Records show Oakland diocese was aware of felony history before moving priest to Fremont

Inside Bay Area/February 24, 2005
By Rob Dennis

Fremont -- Diocese of Oakland leaders knew the Rev. James Clark was on probation for a felony sex crime when he was promoted to serve as pastor of a Fremont church where he allegedly molested three altar boys in the 1970s, according to court records. But information about Clark's 1963 arrest and conviction was not included in the personnel file given to attorneys suing the diocese, leading one plaintiff to accuse church officials of covering up the priest's pattern of misconduct.

"It leads one to believe that perhaps the file had been sanitized," said Dan McNevin, who filed a lawsuit along with two other former altar boys of Corpus Christi parish.

They say Clark, who died in 1989, abused them sexually, mentally and emotionally for periods ranging from two years to a decade.

"It appears that virtually since the inception of the diocese (in 1962), church leadership has had a policy of not removing priests guilty of sexual offenses from the ministry," McNevin said.

The Rev. Mark Wiesner, communications director for the diocese, said he could neither con-firm nor deny the details of Clark's move to Corpus Christi because it happened so long ago.

"What I can tell you is, if there was a priest today with the same situation as Father Clark, he would not be installed (in a Diocese knew of priest's felony parish)," Wiesner said.
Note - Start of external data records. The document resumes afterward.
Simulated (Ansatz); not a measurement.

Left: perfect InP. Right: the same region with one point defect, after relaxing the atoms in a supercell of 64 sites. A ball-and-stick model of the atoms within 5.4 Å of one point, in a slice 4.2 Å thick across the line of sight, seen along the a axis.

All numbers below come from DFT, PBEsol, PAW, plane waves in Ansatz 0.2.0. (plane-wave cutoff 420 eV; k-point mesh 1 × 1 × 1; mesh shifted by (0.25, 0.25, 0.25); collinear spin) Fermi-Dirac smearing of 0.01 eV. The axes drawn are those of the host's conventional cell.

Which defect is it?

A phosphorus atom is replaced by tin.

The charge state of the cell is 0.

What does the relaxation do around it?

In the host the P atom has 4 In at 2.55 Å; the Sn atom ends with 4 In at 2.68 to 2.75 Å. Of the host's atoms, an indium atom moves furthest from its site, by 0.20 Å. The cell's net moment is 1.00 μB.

Wiesner added that he could think of no reason why the information about Clark's conviction would have been excluded from his personnel file, "but the church of 40 years ago acted differently than it does now."

Bishop emeritus John Cummins, who was chancellor of the diocese at the time of Clark's arrest and served as bishop from 1977 to 2003, could not be reached for comment. But McNevin's attorney said Cummins acknowledged in a deposition that he had known about Clark's arrest almost from the beginning.

Clark pleaded guilty to a felony charge of oral copulation in August 1963, when he was 40, after he was arrested with a 19-year-old Aptos man in a Santa Cruz motel, according to court records. At the time, consensual oral copulation was illegal.

When he was arrested, Clark was serving as an associate pastor at St. Paschal parish in Oakland. He was promoted to full pastor and transferred to Corpus Christi in May 1965, as he was reaching the end of his term of probation.

During a deposition last month for the pending Clergy III priest-abuse civil trials, Cummins testified that he and other diocese leaders knew about the Santa Cruz arrest, said attorney Monique Alonso of the San Francisco law firm Gross & Belsky, which represents McNevin and the other former altar boys.

Clark is one of several former Fremont priests accused in the Clergy III lawsuits.

Cummins testified in the deposition that he learned about Clark's arrest during a meeting with then-Bishop Floyd Begin and his assistant, Alonso said.

"It was very evident that the bishop was upset ... that the crime was committed and that the arrest would make it a public issue," Cummins testified.

One of the conditions of Clark's probation was that his bishop be notified of "his problem," according to court records. The judge also ordered him to continue counseling and undergo psychiatric treatment.

"(Diocese leaders) were well aware about what was going on," Alonso said. But when diocese officials gave Clark's personnel file to Gross & Belsky, it contained no reference to the Santa Cruz conviction or any other problems in Clark's past.

"The file was clean as a whistle," Alonso said.

The lawsuit has stirred up emotions at Corpus Christi, where the parish center had been named after Clark upon its completion in 1969.

Thirty-five years later, the current pastor, the Rev. Tim Stier, removed Clark's name from the building, saying he had met with McNevin and believed his accusations. Some former Corpus Christi parishioners, however, refused to believe that Clark had done anything wrong.

McNevin, 45, says he was abused beginning at about age 12, after Clark invited him to answer phones in the parish office.

The other two plaintiffs were not named in the lawsuits.

Clark served at Corpus Christi until 1984.

"Nobody told the people of Niles that they were getting a priest who was still on probation for a sexual-misconduct felony," McNevin said.